Airflow Web Server does not include config map for kubernetes pod template config map
akash-jain-10 opened this issue · 5 comments
Checks
- I have checked for existing issues.
- This report is about the
User-Community Airflow Helm Chart
.
Chart Version
8.6.1
Kubernetes Version
Client Version: version.Info{Major:"1", Minor:"27", GitVersion:"v1.27.1", GitCommit:"4c9411232e10168d7b050c49a1b59f6df9d7ea4b", GitTreeState:"clean", BuildDate:"2023-04-14T13:14:41Z", GoVersion:"go1.20.3", Compiler:"gc", Platform:"darwin/arm64"}
Kustomize Version: v5.0.1
Server Version: version.Info{Major:"1", Minor:"26", GitVersion:"v1.26.3", GitCommit:"9e644106593f3f4aa98f8a84b23db5fa378900bd", GitTreeState:"clean", BuildDate:"2023-03-15T13:33:12Z", GoVersion:"go1.19.7", Compiler:"gc", Platform:"linux/arm64"}
Helm Version
version.BuildInfo{Version:"v3.10.2", GitCommit:"50f003e5ee8704ec937a756c646870227d7c8b58", GitTreeState:"clean", GoVersion:"go1.19.3"}
Description
We are using a custom Airflow plugin that helps us dynamically deploy DAGs via REST APIs.
During the deployment process, we are triggering the SchedulerJob to force scanning the new created DAGs from python code. This is a preferred solution, rather than managing the scan interval time.
However, when running the deployments in k8s with KubernetesExecutor, the new DAGs are not picking up the right pod_template_file. This is because the pod_template_file is only mounted in the Scheduler pod, and not on the Webserver pod, where the plugins run.

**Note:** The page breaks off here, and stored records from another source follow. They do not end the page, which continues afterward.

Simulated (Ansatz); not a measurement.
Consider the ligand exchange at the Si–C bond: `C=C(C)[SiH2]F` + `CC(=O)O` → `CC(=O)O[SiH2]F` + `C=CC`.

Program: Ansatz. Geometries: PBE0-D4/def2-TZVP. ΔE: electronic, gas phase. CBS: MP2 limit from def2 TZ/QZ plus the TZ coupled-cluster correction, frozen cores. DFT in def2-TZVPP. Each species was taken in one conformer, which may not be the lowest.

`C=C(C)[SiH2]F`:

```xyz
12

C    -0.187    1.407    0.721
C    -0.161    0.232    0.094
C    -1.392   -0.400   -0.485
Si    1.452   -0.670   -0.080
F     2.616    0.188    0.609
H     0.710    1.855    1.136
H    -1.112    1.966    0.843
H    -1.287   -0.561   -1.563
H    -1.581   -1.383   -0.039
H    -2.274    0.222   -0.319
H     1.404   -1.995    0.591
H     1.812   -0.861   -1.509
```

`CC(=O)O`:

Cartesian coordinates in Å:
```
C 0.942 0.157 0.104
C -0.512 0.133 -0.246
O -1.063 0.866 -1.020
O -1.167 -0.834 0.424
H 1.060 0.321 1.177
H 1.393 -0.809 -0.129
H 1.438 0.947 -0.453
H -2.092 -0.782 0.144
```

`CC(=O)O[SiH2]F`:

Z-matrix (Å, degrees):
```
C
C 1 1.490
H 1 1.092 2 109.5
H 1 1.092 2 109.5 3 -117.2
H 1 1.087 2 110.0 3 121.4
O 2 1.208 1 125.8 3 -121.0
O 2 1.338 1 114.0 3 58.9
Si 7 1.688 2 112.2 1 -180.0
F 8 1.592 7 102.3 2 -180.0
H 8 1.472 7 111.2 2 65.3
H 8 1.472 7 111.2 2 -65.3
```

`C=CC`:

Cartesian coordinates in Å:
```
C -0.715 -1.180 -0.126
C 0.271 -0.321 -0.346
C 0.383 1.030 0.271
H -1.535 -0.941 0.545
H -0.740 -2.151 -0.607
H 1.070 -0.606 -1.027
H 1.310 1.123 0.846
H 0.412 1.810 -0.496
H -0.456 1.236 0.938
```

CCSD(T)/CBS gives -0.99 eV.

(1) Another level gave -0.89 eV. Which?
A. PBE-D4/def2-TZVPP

If we manually mount the pod_template_file in the right location AIRFLOW__KUBERNETES_EXECUTOR__POD_TEMPLATE_FILE
, then everything works as expected.
This is the chart adding the pod_template_file in the scheduler, but this entry is missing from the webserver chart. However, the official Ariflow charts are indeed adding the pod_template_file to the webserver as well.
Expected Behaviour -
For Plugins that runs on Airflow Web Servers and create DAGs on the fly (programmatically), It should pick up the right pod template file with correct serviceAccount name and dags and logs directory mounted.
Actual Behaviour -
New Kubernetes Pod that spins up for DAGs generated via plugin running on Airflow webServer spins up with default service account name and does not have airflow environment variables (it does not use the pod_template.yaml file associated with scheduler pod).
Alternatives/workarounds -
Currently, we did manage to get a static work around available by passing extraVolumes
and extraVolumeMounts
for web server but since the name of ConfigMap is derived from helm release name, this is not a suggested work around to get things going!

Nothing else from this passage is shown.